It’s that time of the year to hit up some bars. Wait…I’m not talking about those kinds of bars; I’m strictly speaking of the sweet variety, such as cookie and pie bars. (Did I get ya? 😉 ) Last week we shared a Coconut Oil Apple Crumb Bar recipe and today I’m hitting ya with yet another tasty treat: pecan bars. I’m tellin’ ya…this is your cue–if you haven’t made bars lately, now’s the time to get crackin’! I mean, just look at these things…
These pecan bars are the perfect combination of salty and sweet, crunchy and gooey. They’re a delight to your taste buds, truly.
I used both Golden Barrel Light Brown Sugar as well as Supreme Baking Molasses for a full, robust (in an AMAZING mouthwatering-kinda way) flavor. And I even went the extra mile and made some real whipped cream to dollop on top of them. I’m not your mom, so I can’t tell you what to do, but I strongly encourage you to follow suit and do likewise. You won’t hate me, let’s just say that.

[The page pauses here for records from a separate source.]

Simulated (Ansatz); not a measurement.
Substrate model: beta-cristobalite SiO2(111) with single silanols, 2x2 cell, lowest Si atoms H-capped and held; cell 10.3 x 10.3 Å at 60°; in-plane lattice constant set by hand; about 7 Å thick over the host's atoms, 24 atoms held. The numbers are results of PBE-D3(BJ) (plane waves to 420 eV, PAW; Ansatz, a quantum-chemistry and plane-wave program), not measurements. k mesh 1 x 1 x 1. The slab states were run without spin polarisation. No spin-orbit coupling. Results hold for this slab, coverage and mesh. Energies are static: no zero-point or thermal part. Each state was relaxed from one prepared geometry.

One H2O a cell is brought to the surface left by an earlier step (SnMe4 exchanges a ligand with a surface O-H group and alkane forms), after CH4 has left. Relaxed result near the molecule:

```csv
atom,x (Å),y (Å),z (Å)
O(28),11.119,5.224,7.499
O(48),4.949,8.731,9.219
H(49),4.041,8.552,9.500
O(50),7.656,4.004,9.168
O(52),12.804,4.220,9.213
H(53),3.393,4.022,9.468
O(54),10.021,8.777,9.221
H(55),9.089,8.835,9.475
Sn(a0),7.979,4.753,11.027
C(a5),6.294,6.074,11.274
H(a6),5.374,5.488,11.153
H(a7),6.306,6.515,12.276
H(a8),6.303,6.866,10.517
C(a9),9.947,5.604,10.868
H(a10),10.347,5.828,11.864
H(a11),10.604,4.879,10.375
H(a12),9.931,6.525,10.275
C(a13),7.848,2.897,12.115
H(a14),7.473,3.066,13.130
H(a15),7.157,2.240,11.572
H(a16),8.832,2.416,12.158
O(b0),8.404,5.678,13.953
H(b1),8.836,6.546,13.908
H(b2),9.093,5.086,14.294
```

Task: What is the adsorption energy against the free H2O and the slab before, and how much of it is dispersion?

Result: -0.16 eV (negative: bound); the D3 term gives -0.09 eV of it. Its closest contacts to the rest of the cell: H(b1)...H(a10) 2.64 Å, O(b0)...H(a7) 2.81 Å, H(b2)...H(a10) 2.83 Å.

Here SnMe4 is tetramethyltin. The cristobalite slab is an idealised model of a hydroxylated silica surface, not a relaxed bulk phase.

So let’s get to it! First up, you want to line your baking dish with some parchment paper. I chose parchment for this recipe since I was working with a sticky filling. Typically foil works great for cookie bars, but for these pecan bars, I recommend parchment. Because let me tell ya–I had a bad experience once with foil sticking to the bottoms of some caramel pretzel bark I made…and anyone who has metal fillings in their teeth knows exactly where I’m going with that. Yikes…still gives me nightmares. So, definitely line your pan with parchment. And for an even easier removal process, I wiped some coconut oil on the bottom and sides of my dish before I laid the parchment in. Absolutely no sticking/tearing of the paper took place in the extraction process of these here bars. 🙂
Next, on to the shortbread-like crust. It’s simply flour, salt, brown sugar, and cold butter. I used my pastry blender to mix the ingredients together but if you have a food processor, feel free to use that. You work in the ingredients until they’re fully incorporated. It’ll take a few minutes, so don’t rush it. The end product should come together when you press it with your fingers. If it’s too crumbly when you press it, keep mixing!
Then pour the crust mixture into your dish. It’ll look crumbly and separated, but will come together once you press it into the dish. Bake the crust for about 25 minutes until it’s lightly golden (the picture is before it went into the oven).
As the crust is baking, toast some pecans for several minutes just to enhance their flavor a bit.
Now we’re ready to make the rest of the filling, the gooey part…
Whisk together the brown sugar, molasses, light corn syrup and the rest of the ingredients
And pour that on top of the hot crust and stick back in the oven for another 25 minutes or until set in the middle. Your bars shouldn’t wobble when you shake the pan a bit. If they do, stick them back in the oven. They should look like this deliciousness:
And in one easy tug of the parchment paper, the bars lifted right out of the pan. Easy peasy. (But remove them after they’ve completely cooled.)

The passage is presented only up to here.